Sunday, February 24, 2008

When His Pants Burn (liar liar!)

Anyone who knows me knows that I’ve been dating via the Internet for a while now. I’ve met some nice men. Not so nice men. Etc. But the ones that fascinate me are the lying liars who lie.

I met one man at match.com—the internet equivalent to clubbing but that’s a whole nother’ story. We agree to meet in downtown DC. He’s shorter than he said but that’s typical. Many women knock ten pounds off their weight in their profiles and most men add two inches. So that wasn’t a big deal. He seemed nice enough so we go to a bar to have a drink and chat.
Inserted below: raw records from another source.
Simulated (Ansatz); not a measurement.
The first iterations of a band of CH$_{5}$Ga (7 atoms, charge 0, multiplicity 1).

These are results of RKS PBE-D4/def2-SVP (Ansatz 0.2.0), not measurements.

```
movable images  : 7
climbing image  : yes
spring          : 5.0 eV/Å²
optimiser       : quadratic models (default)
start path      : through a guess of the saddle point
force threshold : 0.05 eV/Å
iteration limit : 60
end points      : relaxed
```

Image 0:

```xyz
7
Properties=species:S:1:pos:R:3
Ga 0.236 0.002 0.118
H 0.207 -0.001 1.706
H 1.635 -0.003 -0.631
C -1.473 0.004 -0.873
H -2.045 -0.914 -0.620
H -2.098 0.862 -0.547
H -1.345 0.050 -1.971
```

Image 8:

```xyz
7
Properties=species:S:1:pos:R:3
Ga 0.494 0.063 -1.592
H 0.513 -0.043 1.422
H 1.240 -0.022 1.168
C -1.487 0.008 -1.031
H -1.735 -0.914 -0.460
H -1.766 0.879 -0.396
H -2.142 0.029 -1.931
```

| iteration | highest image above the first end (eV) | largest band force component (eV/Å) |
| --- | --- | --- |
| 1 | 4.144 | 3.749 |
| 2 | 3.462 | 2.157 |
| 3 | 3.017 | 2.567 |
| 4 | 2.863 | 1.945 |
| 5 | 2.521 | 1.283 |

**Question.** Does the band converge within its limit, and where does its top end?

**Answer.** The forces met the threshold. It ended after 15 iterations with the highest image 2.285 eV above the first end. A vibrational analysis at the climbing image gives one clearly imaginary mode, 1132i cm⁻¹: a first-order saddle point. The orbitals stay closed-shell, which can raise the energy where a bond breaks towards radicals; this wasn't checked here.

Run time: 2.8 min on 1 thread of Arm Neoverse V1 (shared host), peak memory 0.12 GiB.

Check the following conversation.
Him:“Do you smoke?”
Me:(after I pick my jaw off the floor) “No! Do you?”
Him: “Uh, yes. But everyone lies about that in their profile.”
Me: “No they don’t!” My voice get’s higher here. Now ‘only dog’s can hear it' high but it went up an octave
Him-laughing: “Well, that’s the worst lie I told.”
Me. I hesitate. Pick up my jaw again: "You mean there’s more?”
No answer
Me: “Well, as long as you’re divorced.”
Loooooonnnnnnnggg silence
Me: “You’re not divorced yet, are you?”
Him: “No, But I’ve been separated for a really long time.”
Oh. My. God. What a trainwreck! At this point, I have a choice. I can storm off in an indignant but righteous huff or...I can make him pay. Hmmm. What to do what to do...
He is so buying me dinner.
Me: “Let’s just have dinner and we’ll see what’s what.”

I order everything and while I don’t pay in money, I do pay. He spends the entire meal staring at my breasts. What an asshat.

Dinner ends (thank God!). He walks me to my car.
Him: "Would you like to come back to my boat?"
The oogling told me what he really wanted.
Me staring in disbelief. “I am not having sex with you. Ever.”
Him: "It wouldn’t be sex. It would be making love.”
Seriously. He said that. Do I look new?
Me: “Does that line work. Ever?”
I turned and left him standing on the sidewalk.

Lesson learned? I can only hope so but I doubt it. Next!

4 comments:

Natalie Damschroder said...

OMG what an idiot. I hope the food was good!

BTW, I bought Breathless yesterday. I was so excited to see you on the shelf again! (Not that it was a surprise, I went looking for it.) :)

Cathy in AK said...

Too bad you weren't in the bar drinking when he said the make love line. That would have been a great spit take moment--right in his face : )

Tracy Montoya said...

OMG, I would have died of barfness. Asshat doesn't even begin to describe THAT.

Amy Jandrey said...

OMG....I so needed that laugh! What an f-wad. Wonder if he realizes how lucky he was that you walked away. He'd have been one hurtin' pup had you REALLY been pissed off. hahahahahahahahah God help me, I don't ever want to end up on your bad side.

Remind me to tell you about the sister of the guy I work with and how she broke her hand on a guy's jaw after he didn't quite understand the meaning of "get lost".